Bates Cycles - Diadrant forks
Posted: Monday 08th June 2020
The Diadrant front forks with their distinctive double curve in Reynolds 531 steel-alloy are the trade-mark of a Bates. These were developed at about the same time as the Cantiflex frame (1935) and the idea was to create a straighter fork for a lively feel, but with the addition of an extra curve to help damp out road shocks. A useful addition on a frame that is stiffer than the norm.
Finalising a design that could be registered proved easier said than done. The initial design – which was advertised as the Diadrant fork in Cycling of December 1935 – was in fact quite different to the type we know now and was changed apparently because the early prototype fell foul of existing patents held by Dunelt. This design had each blade going downwards as normal, but then curved backwards before curving forwards again. This would have provided a higher degree of flex.
By the time the first production Diadrant fork arrived it looked a very different animal. This time the fork extended downwards in the usual manner but then curved forwards and then down again, forming a distinctive double curvature in the lower section.
In fact West London cycle makers Dayton had used a similar design approach (but with wider radius curves) and this may have led to difficulties in registering the design. This was achieved, however, and Bates found themselves with the Diadrant front fork. The new design had the added bonus of making a Bates machine instantly recognisable even at a distance or from pictures in the cycling press This was a vital point for marketing in an age where brand advertising on racing cyclists’ clothing was banned by the organising body.
So does the Diadrant fork actually offer any genuine benefit over a conventional front fork? Maybe. Some Pinarello machines employ a similar double curve design for the front forks used for their top-end models. Here, the material is carbon fibre rather than steel but the principle is the same. The computer boffins at Pinarello claim that in computer simulations the double curve design provides ten per cent greater absorption in a vertical plane but with a five per cent higher level of stability in cornering and braking compared with a conventional shaped fork.
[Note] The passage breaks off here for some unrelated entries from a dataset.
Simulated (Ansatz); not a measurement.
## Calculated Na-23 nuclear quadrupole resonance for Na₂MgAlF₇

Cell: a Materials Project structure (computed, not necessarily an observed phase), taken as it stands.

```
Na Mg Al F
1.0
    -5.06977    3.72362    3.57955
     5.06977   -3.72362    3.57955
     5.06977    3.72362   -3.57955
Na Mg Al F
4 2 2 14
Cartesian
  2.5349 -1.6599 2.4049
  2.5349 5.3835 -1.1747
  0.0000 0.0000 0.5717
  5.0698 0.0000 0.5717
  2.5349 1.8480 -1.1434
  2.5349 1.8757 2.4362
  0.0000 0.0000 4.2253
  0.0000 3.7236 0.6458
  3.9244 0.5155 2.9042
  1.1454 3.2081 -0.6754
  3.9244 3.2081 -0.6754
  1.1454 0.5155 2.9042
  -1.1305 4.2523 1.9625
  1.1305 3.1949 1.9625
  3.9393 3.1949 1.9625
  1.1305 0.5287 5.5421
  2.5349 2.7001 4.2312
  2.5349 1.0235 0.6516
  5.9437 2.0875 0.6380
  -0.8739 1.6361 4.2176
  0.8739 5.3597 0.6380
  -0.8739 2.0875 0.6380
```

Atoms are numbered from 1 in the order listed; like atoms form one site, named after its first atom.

To bring this all down to earth, there is one story that suggests that the Diadrant fork design came about by accident. The tale goes that the Bates Brothers were asked to produce a carrier bike for the local butcher and they incorporated a double bend in the fork to accommodate the shape of the front carrier basket. On riding it, it was said that this design of fork gave improved rider comfort so Horace Bates set about registering the design. It’s probably not true, but a nice story nonetheless.